JoJo's Bizarre Adventure - my vote.

Eva! Mostly because I'm about to do my own rewatch and it'd be like comparing notes!

Like, don't get me wrong, I could write a fucking manifesto on Iruma, but like, four people would care about it. Gotta make it fun for you too.

Guess that makes me number 5.

JoJo is practically a genre unto itself at this point. Possibly more than one. Seeing you tackle that would be like watching a man try to eat Mount Everest. As such, I'm going to have to vote for TTGL. It is so very endearingly ridiculous.

MHA would probs be best
it's wrapping up into a Naruto-esque shit show of a finale.

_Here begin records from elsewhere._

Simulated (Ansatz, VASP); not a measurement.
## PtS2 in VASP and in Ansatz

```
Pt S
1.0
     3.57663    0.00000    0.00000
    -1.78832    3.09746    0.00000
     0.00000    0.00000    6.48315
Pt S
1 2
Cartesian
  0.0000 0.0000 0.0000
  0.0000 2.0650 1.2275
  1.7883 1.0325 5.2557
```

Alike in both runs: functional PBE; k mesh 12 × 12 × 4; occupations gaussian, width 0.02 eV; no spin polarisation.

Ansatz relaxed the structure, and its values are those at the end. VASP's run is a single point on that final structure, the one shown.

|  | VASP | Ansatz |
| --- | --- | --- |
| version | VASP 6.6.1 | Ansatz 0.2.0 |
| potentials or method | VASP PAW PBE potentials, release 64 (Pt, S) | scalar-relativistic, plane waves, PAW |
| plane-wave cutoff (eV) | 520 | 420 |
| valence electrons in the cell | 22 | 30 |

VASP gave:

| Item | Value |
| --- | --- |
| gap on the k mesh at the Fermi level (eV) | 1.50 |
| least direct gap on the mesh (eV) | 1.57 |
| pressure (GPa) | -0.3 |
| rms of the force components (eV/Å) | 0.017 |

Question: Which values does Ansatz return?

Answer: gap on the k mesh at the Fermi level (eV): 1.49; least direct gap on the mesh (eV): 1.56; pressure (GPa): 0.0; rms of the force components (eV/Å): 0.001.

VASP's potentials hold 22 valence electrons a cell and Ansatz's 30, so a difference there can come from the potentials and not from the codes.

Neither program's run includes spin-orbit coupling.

Really down for whatever you put out, but you might want to throw out a strawpoll in another blogpost to get some hard numbers you can stare at, instead of trolling the comments counting them up by hand, or going 'by feel'. Alternative suggestions notwithstanding, this should help a little bit.

My vote is for Rick and Morty because the show and the circumstances around it has got to be some sort of cautionary tale about how your own creation can turn on you and poison your whole life.

Otherwise, dealer's choice. Anything you chose should be illuminating (as well as entertaining.)

5557650

It's not often you can see a showrunner's slow descent into madness on a weekly podcast.

Oh holy carp, you listened to Harmontown? Yeah... I went to the live show back when it was at the Castle a couple of times (when they were still playing D&D regularly (One of my sheep is named Patchins)), and the cringy power dynamic between the regulars fascinated me. I kept listening to the podcast as everything went down the Toilet of Emotions for anthropological reasons. Did Dan not listen to himself? Or...? You couldn't write that sort of thing as fiction; nobody would believe you.

Oh, what a difficult choice.

If I only have one (1) vote, it goes to Rick and Morty. I personally love reading analyses of works that people loved until something happened, since there is both a reason why people loved it in the first place, and a reason why people absolutely despise it now. Those things are just incredible for deep dives.

However, if this is a progressive voting system, here's my ranking:

1. Rick and Morty
Already talked about why I want this.

2. Jojo's Bizarre Adventure
Very similar reasoning, but also since I finally want to figure out why the fuck it had this ridiculous impact on internet culture that not even Rick and Morty had, and I do not want to watch it myself because to be completely honest it sounds like the complete opposite of what I'm into (sci-fi/slice-of-life).

3. Evangelion
I'm dead certain that you'll write more than 20k words if this one wins, and I do not know whether I should consider this a good thing or a bad thing. Also, I should probably finish it at some point. I've been stuck at episode 14(?) for about three years now, so I'd appreciate a heads-up if NGE wins.

4. Tengen Toppa Gurren Lagann
This sounds so much like a thing I'd be into, but before this day I had never really heard of it.

5. My Hero Academia
Honestly, I have no idea why I'm so incredibly apathetic towards this choice. Judging purely from what you've said, I should love the thought of a critical analysis/rant on it. I've never seen or read AoT either, and yet I really liked your blog(s) about that one. Literally no idea.

Still, looking forward to this project no matter how it'll turn out in the end.

Ranked choice:
MHA
Rick
TTGL

5557678

I experienced it the best possible way: By not listening to it personally, but listening to a friend who did enthusiastically summarize it for me in realtime and finding highlight clips. Before the Toilet, Harmon was their favourite working writer.

Felt like having someone else be my polarized lenses to watch the Trinity test through.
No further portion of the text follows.